As FIRE wraps up our annual review of university speech codes for our upcoming speech code report, we are running a blog series about colleges and universities that are just one policy away from dropping their poor, “red light,” speech code ratings. If these universities revise their red light policies before our data collection period ends on September 30, they will earn an improved speech code rating in this year’s report.

Today’s featured school is the University of Notre Dame. Notre Dame’s policy on Responsible Use of Information Technologies (PDF) provides (emphasis added):

Never use University resources to post, view, print, store, or send obscene, pornographic, sexually explicit, or offensive material, except for officially approved, legitimate academic or University purposes.

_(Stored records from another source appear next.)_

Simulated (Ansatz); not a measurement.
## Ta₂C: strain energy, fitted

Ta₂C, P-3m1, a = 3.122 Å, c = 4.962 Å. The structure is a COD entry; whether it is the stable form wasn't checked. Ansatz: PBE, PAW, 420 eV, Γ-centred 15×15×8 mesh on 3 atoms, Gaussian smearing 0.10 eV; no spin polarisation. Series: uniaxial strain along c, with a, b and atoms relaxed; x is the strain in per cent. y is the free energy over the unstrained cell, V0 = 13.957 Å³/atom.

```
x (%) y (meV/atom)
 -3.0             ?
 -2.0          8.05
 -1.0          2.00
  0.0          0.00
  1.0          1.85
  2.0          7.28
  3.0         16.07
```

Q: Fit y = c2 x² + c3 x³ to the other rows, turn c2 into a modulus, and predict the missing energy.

While Notre Dame is a private university, and thus not legally bound by the First Amendment, it promises that:

Notre Dame students and student organizations are free to examine and to discuss all questions of interest to them and to express opinions publicly and privately.

But this is not freedom at all if it does not extend to the expression of opinions that others find “offensive”! Indeed, as we noted in last week’s blog post, the Supreme Court held in Papish v. Board of Curators of the University of Missouri, 410 U.S. 667, 670 (1973), that “the mere dissemination of ideas—no matter how offensive to good taste—on a state university campus may not be shut off in the name alone of ‘conventions of decency.’”

Notre Dame can dramatically improve this policy, and lose its red light rating, simply by removing the incredibly broad ban on “offensive material.” (While the ban on non-obscene “sexually explicit” communications is also troublesome, it is a narrower restriction that FIRE would rate as a yellow, not a red, light).